On a windswept mesa overlooking the Hopi reservation in northeast Arizona are the ruins of the Awat’ovi settlement, the site of a violent clash of religion and culture.
In 1700, Hopi traditionalists massacred Christian converts and destroyed all remnants of Spanish influence in an effort to preserve their unique identity. During the 16th and 17th centuries, Spanish conquistadors, in their search for the legendary Seven Cities of Cibola, asserted control over the numerous Puebloan towns scattered throughout what are today Arizona and New Mexico.
Across European colonies, white settlers brought Christianity with them. They often used religion as a tool of oppression, and banned traditional spiritual practices. Attendant Franciscan and Jesuit priests succeeded in converting many Native Americans, although the Puebloans secretly blended their traditional spirituality with Christianity in their own ceremonies held in traditional kiva chambers.
Cultural tensions, famine, and brutal treatment of the native population eventually precipitated a coordinated rebellion in which the Spanish were overwhelmed by a surprise attack by every pueblo on the same day. Led by Popé from the San Juan Pueblo, the Pueblo Revolt of 1680 successfully eliminated European hegemony, but only briefly as the Spanish gradually reasserted control by 1692.
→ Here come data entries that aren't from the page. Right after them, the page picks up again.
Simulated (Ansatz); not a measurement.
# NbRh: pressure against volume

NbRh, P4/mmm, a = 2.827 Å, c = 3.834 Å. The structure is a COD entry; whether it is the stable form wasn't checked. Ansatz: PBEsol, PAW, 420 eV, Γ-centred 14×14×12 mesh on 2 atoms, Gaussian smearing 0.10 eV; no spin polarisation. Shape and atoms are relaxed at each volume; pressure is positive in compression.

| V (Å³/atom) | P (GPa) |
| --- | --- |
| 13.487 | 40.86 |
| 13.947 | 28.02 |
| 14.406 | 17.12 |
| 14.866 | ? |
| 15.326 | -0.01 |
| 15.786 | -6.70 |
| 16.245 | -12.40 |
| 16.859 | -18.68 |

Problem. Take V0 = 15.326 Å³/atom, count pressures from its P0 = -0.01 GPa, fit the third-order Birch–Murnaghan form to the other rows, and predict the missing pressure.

The native inhabitants of Awat’ovi, however, were divided on the question of welcoming back European (read: Christian) influence. Following an ultimatum issued by Hopi traditionalists in 1700, all men who cooperated with the Spanish or adopted Christianity were slaughtered, and the church was destroyed.
Ironically, the word “Hopi” generally means “people of peace,” and violence is anathema to their belief system. Traditionalists, therefore, had to call upon a special Katsina ogre spirit to descend on the village and carry out the ultimatum.
Following this devastating tragedy, Awat’ovi was permanently abandoned and the Spanish never returned to Hopi territory. As a direct result of the Awat’ovi revolt, the Hopi culture today is distinct from other pueblos for not including any European or Christian elements in their ceremonies, which continue to be performed much the same as they were hundreds, if not thousands, of years ago.
Awat’ovi was excavated in the early 20th century by archaeologists from Harvard’s Peabody Museum. Recovered kiva murals have been reproduced and adapted to decorate numerous places in northern Arizona including buildings at the Grand Canyon.
Know Before You Go
Visitors cannot access the ruins without a Hopi guide, and the friendly staff at the Hopi Cultural Center on Second Mesa will gladly provide information. Gary Tso of the Left-Handed Hunter Tour Company has been leading educational tours to the Awatovi site for many years. Visitors to Second Mesa should also look for Katsina doll carvings of the Awatovi ogre which are still made occasionally by carvers.
Also, visitors to the area should look for the prolific artwork of Fred Kabotie and his son Michael who both incorporated Awatovi symbolism into their creations.
These ruins are located south of Keams Canyon on the Hopi Indian Reservation.